NavList:
A Community Devoted to the Preservation and Practice of Celestial Navigation and Other Methods of Traditional Wayfinding
From: David Pike
Date: 2020 Nov 17, 01:47 -0800
Ed Popko you wrote: Does anyone recognize these cards? There are 7 in the set, printed both sides
Well it’s no good googling ‘star strips’. That will only get you into trouble. Googling ‘star constellation identification strips’ gets you to the right type of stars but is not much help after that.

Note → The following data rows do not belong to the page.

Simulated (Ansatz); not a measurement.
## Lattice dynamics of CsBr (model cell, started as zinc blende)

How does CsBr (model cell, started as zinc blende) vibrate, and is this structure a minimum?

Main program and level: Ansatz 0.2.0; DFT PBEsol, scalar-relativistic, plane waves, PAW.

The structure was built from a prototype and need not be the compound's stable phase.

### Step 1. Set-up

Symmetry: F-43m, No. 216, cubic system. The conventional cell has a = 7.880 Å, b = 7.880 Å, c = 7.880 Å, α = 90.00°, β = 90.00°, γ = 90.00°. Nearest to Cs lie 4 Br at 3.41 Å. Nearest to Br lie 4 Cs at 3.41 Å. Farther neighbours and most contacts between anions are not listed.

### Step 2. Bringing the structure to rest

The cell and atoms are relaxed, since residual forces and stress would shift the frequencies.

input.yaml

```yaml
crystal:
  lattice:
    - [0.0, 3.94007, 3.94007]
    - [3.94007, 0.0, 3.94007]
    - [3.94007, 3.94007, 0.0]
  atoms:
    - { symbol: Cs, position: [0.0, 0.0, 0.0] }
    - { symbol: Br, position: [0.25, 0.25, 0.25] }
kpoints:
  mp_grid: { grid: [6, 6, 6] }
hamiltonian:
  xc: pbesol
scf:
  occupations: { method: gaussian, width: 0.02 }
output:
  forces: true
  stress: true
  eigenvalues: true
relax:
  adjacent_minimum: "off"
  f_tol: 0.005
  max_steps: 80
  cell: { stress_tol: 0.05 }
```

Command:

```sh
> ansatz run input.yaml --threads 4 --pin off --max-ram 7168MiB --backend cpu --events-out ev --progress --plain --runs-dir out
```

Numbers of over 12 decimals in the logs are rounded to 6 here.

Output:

An avenue to follow might be materials and manufacture. The inner film appears to be poorly copied by modern standards laminated between a type of plastic which darkenss slightly with age, possibly celluloid ish. How does it smell/singe. It looks like the sort of material my 30/60 and 45 degree set squares at college were made from. This plus the 57 named stars hints at the late 50s early 60s at a time before digital photography. This might mean that an item produced on a small scale was never properly photographed or archived. Hence no appearance in Google Images.
The stars appear to move down across the centre line. Has anyone checked if the centre lines are parallel to the celestial equator and what the move down interval is? The hour angle??? calibration appears to have no obvious units. Does anyone recognise them?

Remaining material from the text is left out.